Ankhi Mukherjee is Professor of English and World Literatures at Oxford and a Fellow of Wadham College. Mukherjee’s first book is Aesthetic Hysteria: The Great Neurosis in Victorian Melodrama and Contemporary Fiction (Routledge, 2007). Her second monograph, What Is a Classic? Postcolonial Rewriting and Invention of the Canon, published by Stanford University Press in 2014, examined the residual influence of the Eurocentric canon on postcolonial and world literatures. It won the British Academy Rose Mary Crawshay Prize for Literature in 2015.

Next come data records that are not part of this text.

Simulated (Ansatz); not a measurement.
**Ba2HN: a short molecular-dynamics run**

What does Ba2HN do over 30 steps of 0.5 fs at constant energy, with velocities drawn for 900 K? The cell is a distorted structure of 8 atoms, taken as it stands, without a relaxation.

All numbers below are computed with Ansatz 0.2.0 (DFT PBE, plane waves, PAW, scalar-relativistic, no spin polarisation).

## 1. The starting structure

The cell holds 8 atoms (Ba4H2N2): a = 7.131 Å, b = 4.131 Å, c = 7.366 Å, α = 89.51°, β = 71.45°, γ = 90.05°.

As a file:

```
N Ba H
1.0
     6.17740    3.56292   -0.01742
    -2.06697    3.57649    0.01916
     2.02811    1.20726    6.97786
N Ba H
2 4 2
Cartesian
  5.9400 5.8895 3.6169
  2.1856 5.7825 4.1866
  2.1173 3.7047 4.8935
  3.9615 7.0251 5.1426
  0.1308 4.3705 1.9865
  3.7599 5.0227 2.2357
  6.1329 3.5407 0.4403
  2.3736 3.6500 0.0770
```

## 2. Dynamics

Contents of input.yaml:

Mukherjee's areas of specialism are Victorian literature and culture, contemporary British and Anglophone fiction, postcolonial studies, psychoanalysis, philosophical theory and intellectual history. She has published on a wide range of topics in prestigious peer-reviewed journals in her field: PMLA, MLQ, Contemporary Literature, Paragraph, Parallax, Critique, and others. She has chapters in several collaborative volumes and is on the editorial board of Oxford Bibliographies Online, a flagship OUP project, Women: A Cultural Review, and Postcolonial Literary Inquiry, a Cambridge University Press journal. She has co-edited (with Laura Marcus) A Concise Companion to Psychoanalysis, Literature, and Culture (Wiley-Blackwell, 2014).
Ankhi Mukherjee is currently at work on two projects: her third monograph, The Psychic Life of the Poor: A City Unseen in Mumbai, London, and New York, and a collection of essays, After Lacan, which she is editing for Cambridge University Press.